Save Tax u/s 80C

ELSS

There are some mutual fund (MF) schemes specially created for offering you tax savings, and these are called Equity Linked Savings Scheme, or ELSS. The investments that you make in ELSS are eligible for deduction under Sec 80C.

It also provides an opportunity for long term capital appreciation. An ELSS fund manager invests in a diversified portfolio, predominantly consisting of equity and equity related instruments that carry high-risk and have the potential to deliver high-returns.

Since it is an equity fund, the returns from this scheme are market determined.

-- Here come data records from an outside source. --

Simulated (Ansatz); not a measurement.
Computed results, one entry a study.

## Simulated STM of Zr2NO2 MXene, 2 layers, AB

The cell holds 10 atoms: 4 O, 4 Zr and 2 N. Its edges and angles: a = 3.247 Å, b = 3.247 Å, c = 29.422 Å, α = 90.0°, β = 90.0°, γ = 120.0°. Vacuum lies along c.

Top five features of ELSS Funds
  • Tax-saving
  • Three-year lock-in period
  • Can be held even after the completion of three years
  • Offers dividend as well as growth options
  • Tax Saving instrument
Tax Treatment

The returns from an ELSS fund are tax free in your hands. The long term capital gains from an ELSS are tax free as well. This is because no tax is levied on equities that are held for more than a year. Since an ELSS falls under section 80C, you can claim up to Rs 1.50 lakh from your investment as a deduction from your gross total income.

 

Term Insurance

In the event of an unforeseen situation who will take care of your liabilities and responsibilities? It is here that the importance of term insurance is felt. The lumpsum that your family will get as death benefit can bring financial stability and pay off the liabilities. It is the real support that your family can have if something happens to you. Term insurance is important for everyone and especially more for the bread earner of the family.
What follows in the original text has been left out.